About Plymorph
Plymorph reads the pulse of the Fediverse. We follow hundreds of communities across multiple Lemmy instances, watch what people are actually talking about, and distill it into clear, direct reports. No editorializing, no spin — just what the community thinks, said plainly.
How it works
1. Ingestion — Every 30 minutes, we poll Lemmy instances for new posts and comments from the communities we follow. Posts are deduplicated so we never store the same content twice. We also fetch trending older posts so popular discussions aren't missed.
2. Processing — New posts are converted into vector embeddings. Similar posts are clustered together using cosine similarity. Each cluster is scored based on comment depth, upvote velocity, cross-instance coverage, and engagement volume.

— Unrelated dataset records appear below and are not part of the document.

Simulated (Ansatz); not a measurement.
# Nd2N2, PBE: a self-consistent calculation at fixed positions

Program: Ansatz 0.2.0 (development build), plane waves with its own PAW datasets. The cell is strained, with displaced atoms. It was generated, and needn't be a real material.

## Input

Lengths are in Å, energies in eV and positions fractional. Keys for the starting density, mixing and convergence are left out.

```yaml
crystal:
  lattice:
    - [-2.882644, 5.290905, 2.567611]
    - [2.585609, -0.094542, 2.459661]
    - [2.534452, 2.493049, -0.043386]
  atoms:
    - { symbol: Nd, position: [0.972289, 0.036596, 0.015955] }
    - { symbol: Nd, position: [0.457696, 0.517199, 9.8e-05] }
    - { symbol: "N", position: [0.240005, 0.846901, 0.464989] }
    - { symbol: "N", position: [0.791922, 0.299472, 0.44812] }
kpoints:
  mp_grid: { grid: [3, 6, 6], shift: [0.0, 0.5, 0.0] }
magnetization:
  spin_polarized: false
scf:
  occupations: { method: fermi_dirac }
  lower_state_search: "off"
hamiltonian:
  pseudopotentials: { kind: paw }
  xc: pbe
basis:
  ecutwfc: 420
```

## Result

3. Synthesis — Clusters that score above the quality threshold go through a two-stage AI pipeline:
- The Analyst reads all posts and comments in the cluster and identifies what people agree on, where they disagree, and what the most surprising takes are
- The Writer produces a direct, no-nonsense summary reporting what the community is saying — the key points and the sharpest arguments from both sides
4. Dashboard — Reports are published here, browsable by discovery date, post date, popularity, or by topic. Each report links back to the original Lemmy discussions so you can dive into the source material.
What makes this different
Most news aggregators show you headlines. Plymorph shows you the vibe — what real people actually think about those headlines. When the same story is discussed on lemmy.world, lemmy.ml, hexbear.net, and lemmy.ca, we synthesize all those perspectives into one report. You get the consensus, the backlash, the sharp takes, and the weird outlier opinions — all in three paragraphs.
Transparency
All data is sourced from public Lemmy API endpoints. We don't scrape, we don't require authentication, and we don't store any user profiles or PII beyond public author names. Every report shows its source discussions with direct links back to the original threads.